City University of New York prides itself on earning high placements in college social mobility rankings published by sites such as The Chronicle of Higher Education. However, with CUNY constantly raising their tuition, CUNY is putting in danger their affordability and continued enrollment of lower income students, which is the very thing that put them so high up on social mobility lists in the first place.
On June 26, CUNY students received an unexpected email. The email revealed a tuition increase would be effective starting the Fall 2019 semester. Approximately just a year prior to that, on July 3, 2018, CUNY students had received another email. The email revealed a tuition increase to take effect for the Fall 2018 semester. CUNY has raised the tuition for two years in a row. But where are the improvements? What are the new costs going toward? And how do the tuition hikes affect the students, staff and faculty?
The hike effects everyone, including a sophomore psychology major at Queens College who chose to remain anonymous due to her undocumented status. When asked about how the tuition hike affects her, she replied “Since I’m undocumented, I don’t qualify to receive financial aid. My tuition comes completely out of my pocket, so any increase to the tuition, even if it’s small, hits me pretty hard.” When asked what she thinks the money is going toward, she believes that there is corruption in the system, and that the CUNY board of trustees are using it to fill their pockets since she has not seen any improvements at Queens College after the tuition increases and that her friends have not seen improvements either at their respective CUNY schools, which include Hunter College and Baruch College.
According to their website, NYPIRG is a “non-partisan, nonprofit, research and public education organization.” NYPIRG has chapters at many college campuses, including our very own, QC. In an interview with Meg Williams, project coordinator of the NYPIRG chapter at QC, listed numerous things. Among them are fighting to preserve funding for the ASAP program, getting tuition freezes, such as in 2016 and improvements in TAP. When asked what they are currently doing involving CUNY tuition and higher education, Williams responded that they are currently working with the CUNY Rising alliance, the PSC and other city unions in organizing.

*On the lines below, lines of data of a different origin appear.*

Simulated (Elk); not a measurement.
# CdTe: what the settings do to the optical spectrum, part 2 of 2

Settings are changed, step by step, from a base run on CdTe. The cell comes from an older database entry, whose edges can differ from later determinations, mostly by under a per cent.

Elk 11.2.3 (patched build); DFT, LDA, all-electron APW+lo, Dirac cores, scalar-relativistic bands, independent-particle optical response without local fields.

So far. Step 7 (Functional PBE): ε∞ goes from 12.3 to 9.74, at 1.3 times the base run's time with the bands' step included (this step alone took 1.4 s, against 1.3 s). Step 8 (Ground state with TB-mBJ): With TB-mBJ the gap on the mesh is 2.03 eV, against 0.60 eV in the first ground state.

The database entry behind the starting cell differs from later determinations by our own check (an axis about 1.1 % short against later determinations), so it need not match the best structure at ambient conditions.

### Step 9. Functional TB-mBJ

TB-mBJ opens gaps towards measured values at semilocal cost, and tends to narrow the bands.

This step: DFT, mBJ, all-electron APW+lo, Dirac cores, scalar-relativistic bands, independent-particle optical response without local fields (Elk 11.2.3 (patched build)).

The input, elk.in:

According to PSC CUNY, public funding for the University has been reduced by 300 million dollars over the past three years. “Instead of restoring public funding, the governor and legislature agreed to five straight years of tuition hikes.” Rather than using funds from public sources, Cuomo has deemed it necessary to come out of student’s pockets.
When asked if CUNY has given a reason for the raise in tuition, Williams answered that the reason CUNY dictated the raises were necessary for funding a new contract for faculty and staff. However, Williams feels that this “unnecessarily pits the needs of faculty against the needs of students.” Williams elaborated, explaining that CUNY has other sources of funding that they could use instead, such as using more state funds and not relying so much on tuition money. It was only in the last 5-10 years where most of CUNY’s operating budget came from tuition and not from state funds.
When asked what students can do to protest against tuition hikes and advocate for affordable education, Williams offered many suggestions. The most important thing she thinks they can do is to stay informed on what the board of trustees is doing because in the past when the board has attempted to do things that were highly disliked by students, the students have sometimes been able to defeat them, but when the board succeeds in their attempt, it’s because students were unaware of what was happening. Students have the opportunity to go to board of trustee meetings and testify, which also helps them meet other students involved in activism. Williams also recommends voting and pressuring officials.